The Moon Will Get Its Own Mobile Phone Network in 2019

An artist's illustration of a PTScientists Audi Quattro rover exploring the moon near NASA's Apollo 17 lunar rover. The moon will get a 4G mobile phone network to connect the rover and its twin to a PTScientists lander.
An artist's illustration of a PTScientists Audi Quattro rover exploring the moon near NASA's Apollo 17 lunar rover. The moon will get a 4G mobile phone network to connect the rover and its twin to a PTScientists lander. (Image credit: PTScientists)

Call it one giant leap for 4G. The moon is about to get its very own mobile phone network.

Vodafone Germany has teamed with Nokia to build the first 4G network on the moon. The network, which will be built in 2019, will support a private lunar rover mission by the Berlin-based team Part Time Scientists, known as PTScientists. The group was one of several teams that competed in the Google Lunar X Prize, a private race to the moon that will end in March with no winners.

But although the Google Lunar X Prize competition is over, PTScientists' "Mission to the Moon" is not. The group aims to launch a lander and two small rovers to the moon from Cape Canaveral, Florida on a SpaceX Falcon 9 rocket during the 50th-anniversary year of NASA's Apollo 11 moon landing.

The moon's 4G network, which Vodafone Germany announced Tuesday (Feb. 27), will support PTScientists' twin Audi Quattro rovers and their lander ALINA (short for Autonomous Landing and Navigation Module). PTScientists will use its rovers to study the lunar rover used by the Apollo 17 astronauts during their historic December 1972 mission to the moon's Taurus-Littrow Valley.

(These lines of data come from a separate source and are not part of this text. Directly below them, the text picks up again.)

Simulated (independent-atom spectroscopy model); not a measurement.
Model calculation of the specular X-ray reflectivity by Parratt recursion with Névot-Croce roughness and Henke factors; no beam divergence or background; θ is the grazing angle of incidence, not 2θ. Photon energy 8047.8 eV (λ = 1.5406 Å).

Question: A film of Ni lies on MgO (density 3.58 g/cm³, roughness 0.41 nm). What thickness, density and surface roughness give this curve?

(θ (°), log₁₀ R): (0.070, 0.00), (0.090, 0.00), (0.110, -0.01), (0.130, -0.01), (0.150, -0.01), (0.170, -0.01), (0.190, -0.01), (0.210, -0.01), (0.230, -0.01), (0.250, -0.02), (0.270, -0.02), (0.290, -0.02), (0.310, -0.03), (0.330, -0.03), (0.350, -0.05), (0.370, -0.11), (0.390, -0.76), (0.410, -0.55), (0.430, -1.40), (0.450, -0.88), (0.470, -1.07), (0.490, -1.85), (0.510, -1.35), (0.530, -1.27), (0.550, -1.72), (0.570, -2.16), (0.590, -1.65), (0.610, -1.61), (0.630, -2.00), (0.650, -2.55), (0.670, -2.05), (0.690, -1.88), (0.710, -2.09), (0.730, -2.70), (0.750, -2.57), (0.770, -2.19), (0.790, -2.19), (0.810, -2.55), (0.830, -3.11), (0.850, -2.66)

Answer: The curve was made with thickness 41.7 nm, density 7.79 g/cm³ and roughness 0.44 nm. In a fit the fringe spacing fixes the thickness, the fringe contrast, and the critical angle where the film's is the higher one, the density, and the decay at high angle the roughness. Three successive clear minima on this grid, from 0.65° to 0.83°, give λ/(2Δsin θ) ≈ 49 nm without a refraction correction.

Vodafone picked Nokia to build a space-worthy version of its Ultra Compact Network, one that will be the lightest ever made, at just 2.2 lbs. (1 kilogram) — no heavier than a bag of sugar, Vodafone representatives said in a statement.

"This project involves a radically innovative approach to the development of mobile network infrastructure," Vodafone Germany CEO Hannes Ametsreiter said in the same statement. "It is also a great example of an independent, multi-skilled team achieving an objective of immense significance through their courage, pioneering spirit and inventiveness."

Under the plan, PTScientists' ALINA lander will use the 4G network to beam the first live HD video feed from the surface of the moon. The signal, which will operate in the 1,800-MHz frequency band, "will be broadcast to a global audience via a deep space link that interconnects with the PTScientists server in the Mission Control Centre in Berlin," according to the statement.

"This important mission is supporting, among other things, the development of new space-grade technologies for future data networking, processing and storage, and will help advance the communications infrastructure required for academics, industry and educational institutions in conducting lunar research," Marcus Weldon, chief technology officer at Nokia and president of Bell Labs, said in the statement. "These aims have potentially wide-ranging implications for many stakeholders and humanity as a whole, and we look forward to working closely with Vodafone and the other partners in the coming months, prior to the launch in 2019."

An illustration of PTScientists' Autonomous Landing and Navigation Module (ALINA) on the moon. (Image credit: PTScientists)

In a statement, PTScientists CEO and founder Robert Böhme called the 4G network a "crucial first step for sustainable exploration of the solar system." By using a 4G network, PTScientists will be able to beam data from the Quattro rovers to the ALINA lander without depleting precious energy reserves or requiring the rovers to be stationary while transmitting data, the team explained in a mission description.

"With Mission to the Moon, we will establish and test the first elements of a dedicated communications network on the moon," Böhme said in the statement. "The great thing about this LTE solution is that it saves so much power, and the less energy we use sending data, the more we have to do science!"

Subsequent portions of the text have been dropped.